There are some things that aren’t clear though. Jacob says that Carlisle came by “before your people arrived.” And I’m pretty sure he doesn’t mean Bella’s family. I would protest that meaning Forks probably didn’t exist yet back then, but my knowledge of Westward Migrations in the 1850’s (?) isn’t that great.
Chapter 07
Nightmare time! Werewolf-Jacob and Vampire-Edward. Could this be any more obvious? Bella spends most of the time dragging her feet through stuff I could have done without knowing about, before having a moment of genius and researching vampires on the internet. Of course, there’s nothing useful to be found except a one liner about “good” vampires.
Lo! A trip into the woods! And Bella thinks (if what she does counts as thinking) about her ‘research’ and the possibility of Edward being a vampire. She briefly comes to an intelligent notion – to avoid Edward altogether – after concluding that he’s ‘not human.’ Her steps towards self preservation and common sense are blocked by charmers like this:
Because when I thought of him, of his voice, his hypnotic eyes, the magnetic force of his personality, I wanted nothing more than to be with him right now.
Edward may have the vampire magnetic charm, but saying he has a personality is stretching things a bit. He’s more like the token pretty boy than anything else. Bella’s freaky wondering about where he is and what he is all the time is getting a little weird, especially since Edward doesn’t have much screen time and their sole conversation consisted of , “I’m really dangerous but I’ve given up on avoiding you so now it’s up to you to preserve yourself. Oh, and don’t fall in the ocean.”

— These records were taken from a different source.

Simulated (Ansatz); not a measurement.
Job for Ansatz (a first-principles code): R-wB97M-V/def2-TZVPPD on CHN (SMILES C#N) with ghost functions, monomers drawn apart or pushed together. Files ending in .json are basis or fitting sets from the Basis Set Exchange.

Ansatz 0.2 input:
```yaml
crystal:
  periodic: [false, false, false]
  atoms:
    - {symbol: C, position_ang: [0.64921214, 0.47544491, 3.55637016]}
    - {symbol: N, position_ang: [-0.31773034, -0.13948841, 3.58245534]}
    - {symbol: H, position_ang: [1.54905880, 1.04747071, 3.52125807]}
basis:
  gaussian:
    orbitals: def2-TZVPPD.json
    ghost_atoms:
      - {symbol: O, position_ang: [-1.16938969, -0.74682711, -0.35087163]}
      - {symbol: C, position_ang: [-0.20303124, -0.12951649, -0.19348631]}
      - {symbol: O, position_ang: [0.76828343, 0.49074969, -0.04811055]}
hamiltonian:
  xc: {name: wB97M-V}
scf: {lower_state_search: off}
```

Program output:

But Bella does come to a reasonable outcome: avoid Edward.
Given her weird obsession with a guy she hardly knows who spent most of his time acting like he doesn’t like her – and given there’s still a buttload of chapters left – this is obviously not going to work. Because quite frankly Edward, infrequently appearing as he is, is probably the only plot in the book anyway and taking him out of the picture would leave us with no story at all.
This is sad.
Charlie is still my favorite character.
Blah blah blah. Mike still has crush for some reason but he’s a nerd so he’s out. Cullens mysteriously absent from school. Bella has conniptions is more worried than she reasonably should be. Agrees to help other girls buy dresses.